A quick Internet search for ways to get someone’s bank or investment account information returns at least a dozen private investigation companies that promise to find these records “anywhere in the US and worldwide” for judgment collections, verification of net worth and for “just about any other purpose.” But a closer look at these Web sites reveals a fine-print disclaimer stating that the information is from public records such as divorce cases and probate filings. And there are a few that do not bother with a disclaimer, providing only an 800 number to call.
Asset searches, which may include bank and investment accounts, are not illegal; however, certain actions to obtain this information, such as pre-texting, are illegal. And although there are methods that can be used to obtain financial information covertly, most if not all, are questionable and often futile. There is no clear way for anyone other than the account holder, a designated representative or a party with a valid court order to get account information without violating the law.

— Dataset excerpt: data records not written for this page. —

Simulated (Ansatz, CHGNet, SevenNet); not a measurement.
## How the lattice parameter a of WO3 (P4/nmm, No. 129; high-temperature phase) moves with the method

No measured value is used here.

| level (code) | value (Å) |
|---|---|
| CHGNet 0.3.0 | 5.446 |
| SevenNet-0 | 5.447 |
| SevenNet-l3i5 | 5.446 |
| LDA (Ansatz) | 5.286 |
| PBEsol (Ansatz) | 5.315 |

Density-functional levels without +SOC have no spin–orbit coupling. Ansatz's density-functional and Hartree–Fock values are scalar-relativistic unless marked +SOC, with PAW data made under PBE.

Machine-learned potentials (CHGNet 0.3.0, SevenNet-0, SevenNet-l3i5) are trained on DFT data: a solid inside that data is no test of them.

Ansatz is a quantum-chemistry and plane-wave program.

There is a general misconception that a judgment, just by virtue of its issuance, can be used to force a bank or financial institution to disclose account information, but the enforcement of judgments is governed by each state’s laws. In California, for example, a writ of execution is necessary. These writs are rendered on a county-by-county basis and direct a levying officer (usually a sheriff) to serve the writ on the named institution. The institution then may be required to freeze the account and in some cases to hand over the account balance. State laws also allow the creditor, after a judgment is obtained, to examine and request asset information from the debtor. This, however, puts the debtor on notice and may result in draining an account before a writ of execution is served.
The privacy protection laws that govern access to financial information under false pretenses depend on whether the affected customer is a consumer or a business entity. The more significant legislation is directed at protecting consumers, defined generally in the laws and in interpretative decisions as ”individuals consuming goods or services for personal or household use.” The Gramm-Leach-Bliley Act (GLBA) prohibits obtaining customer information from a financial institution under false pretenses and imposes an obligation to protect customer information. Under the GLBA, a customer means “an individual consumer,” which is essentially the same as the definition of a consumer under the Fair Credit Reporting Act (FCRA). In addition to the GLBA and FCRA, there are other potentially applicable federal privacy laws, as well as a long list of state laws. But even if a specific law may cover only consumers, the financial institution’s contract with the business customer would certainly be construed as preventing third-party access.